Question

The central angle and radius of a sector of a circular disc are ${{180}^{\circ }}$ and 21 cm respectively. If the edges of the sector are joined together to make a hollow cone, then find the radius of the cone.

Answer 1

Hint: Closely observing the sector is actually a semicircle and its circumference is equal to the base of cone

Complete step-by-step answer:

In the question, data given is a circular disc with central angle 180 degrees and radius 21 cm.
As we know the central angle of the sector, we will derive the formula of circumference of sector by using the formula,


Circumference of Sector = $\dfrac{\theta }{360}\times 2\pi r$

where $\theta $ is the central angle given and r is the radius of the sector.

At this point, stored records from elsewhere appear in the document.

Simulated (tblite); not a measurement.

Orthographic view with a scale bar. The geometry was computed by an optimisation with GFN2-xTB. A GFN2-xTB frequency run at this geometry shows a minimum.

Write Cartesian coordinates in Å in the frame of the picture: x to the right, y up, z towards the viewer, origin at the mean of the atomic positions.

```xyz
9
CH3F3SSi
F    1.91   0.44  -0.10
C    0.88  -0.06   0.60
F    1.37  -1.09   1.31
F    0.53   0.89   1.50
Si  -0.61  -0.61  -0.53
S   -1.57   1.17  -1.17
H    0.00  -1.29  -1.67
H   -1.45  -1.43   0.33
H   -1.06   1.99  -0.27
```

So, the circumference is $\begin{align}

  & =\dfrac{180}{360}\times 2\pi r \\

 & =\dfrac{1}{2}\times 2\pi r \\

 & =\pi r \\

\end{align}$

So, the circumference of the sector is $=\dfrac{22}{7}\times 21cm=66cm$

Now the sector is transformed into a hollow cone which is represented in fig 1 and fig 2 respectively

The cone formed after the transformation let the radius of the circular base of the cone be $r'$ . Then the circumference of the base of the cone will be $2\pi r'$ .The radius of the sector will become slant height l of the cone.

So,

\[\begin{align}

  & 2\pi r'=66 \\

 & \Rightarrow 2\times \dfrac{22}{7}\times r'=66 \\

 & \Rightarrow r'=\dfrac{1}{2}\times \dfrac{7}{22}\times 66 \\

 & \text{ }=10.5cm \\

\end{align}\]

Hence the radius of the hollow cone is 10.5 cm.

Note: In this type of question if any other angle would be given, then we should use perimeter = $\dfrac{\theta }{360}\times 2\pi r$ where $\theta $ is angle of sector.